Onstage during “Donut Girl,” Brace found himself watching Jutz’ guitar playing slightly in awe.

“I know,” he said coming out of the song. “I forget to start singing because of Thomm’s playing.

It was Jutz who wrote a song about a bend on the Cumberland River known on nautical maps as “Hartford’s Bend.” The famed songwriter John Hartford who penned “Gentle on My My Mind” had a house overlooking the river and boats would blow their whistles when they passed. The trio listened a lot to Hartford during the making of Riverland and Brace says he is surprised they didn’t include one of his songs.

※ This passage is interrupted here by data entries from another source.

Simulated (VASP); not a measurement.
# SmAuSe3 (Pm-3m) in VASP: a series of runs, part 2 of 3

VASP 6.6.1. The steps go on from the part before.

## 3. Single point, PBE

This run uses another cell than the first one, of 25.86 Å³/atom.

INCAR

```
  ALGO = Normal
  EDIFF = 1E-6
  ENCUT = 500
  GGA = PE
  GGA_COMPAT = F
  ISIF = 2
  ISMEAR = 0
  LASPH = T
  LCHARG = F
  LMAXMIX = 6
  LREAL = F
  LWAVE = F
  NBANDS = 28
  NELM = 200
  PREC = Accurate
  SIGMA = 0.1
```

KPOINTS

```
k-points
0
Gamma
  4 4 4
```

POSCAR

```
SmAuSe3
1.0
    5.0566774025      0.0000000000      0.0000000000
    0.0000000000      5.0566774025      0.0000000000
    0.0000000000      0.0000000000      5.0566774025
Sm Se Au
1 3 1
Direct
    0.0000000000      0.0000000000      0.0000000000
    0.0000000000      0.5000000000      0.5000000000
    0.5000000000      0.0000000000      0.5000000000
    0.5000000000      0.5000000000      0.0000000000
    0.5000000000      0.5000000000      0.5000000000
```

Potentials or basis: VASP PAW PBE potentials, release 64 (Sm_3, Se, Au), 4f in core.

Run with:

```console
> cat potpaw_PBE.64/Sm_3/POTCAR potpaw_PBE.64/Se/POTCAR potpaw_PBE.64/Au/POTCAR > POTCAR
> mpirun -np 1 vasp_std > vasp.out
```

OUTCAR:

In “Drowned and Washed Away,” the trio’s voices blended to describe the darkness of what you can’t see.  Brace is still is in awe of a river that’s three-quarters of a mile wide but at one point became sixty-miles wide. He mentions the book  The Great Flood of 1927. he empathy and  ability to write about the characters whose lives were destroyed personalizes the tragic events.

Soon it will be July 4, a day that will live in infamy in Vicksburg. It’s also one of the two times of year that Brace re-unites his old band Last Train Home in Washington, D.C. Brace has been thinking a lot about the future of the band, the one he says was once described as might have been the next Jayhawks or something”

That was then and this now. Another song about the inexorable march of time is played. “Time Curves and Rolls Away.”

As night ended and Brace came off stage, shaking hands with well wishers. As he passes by me, he mentions it was about the best show they’d played. He could tell by the harmonies. They were just right.

I couldn’t help but think Mike Auldridge surely would have been proud.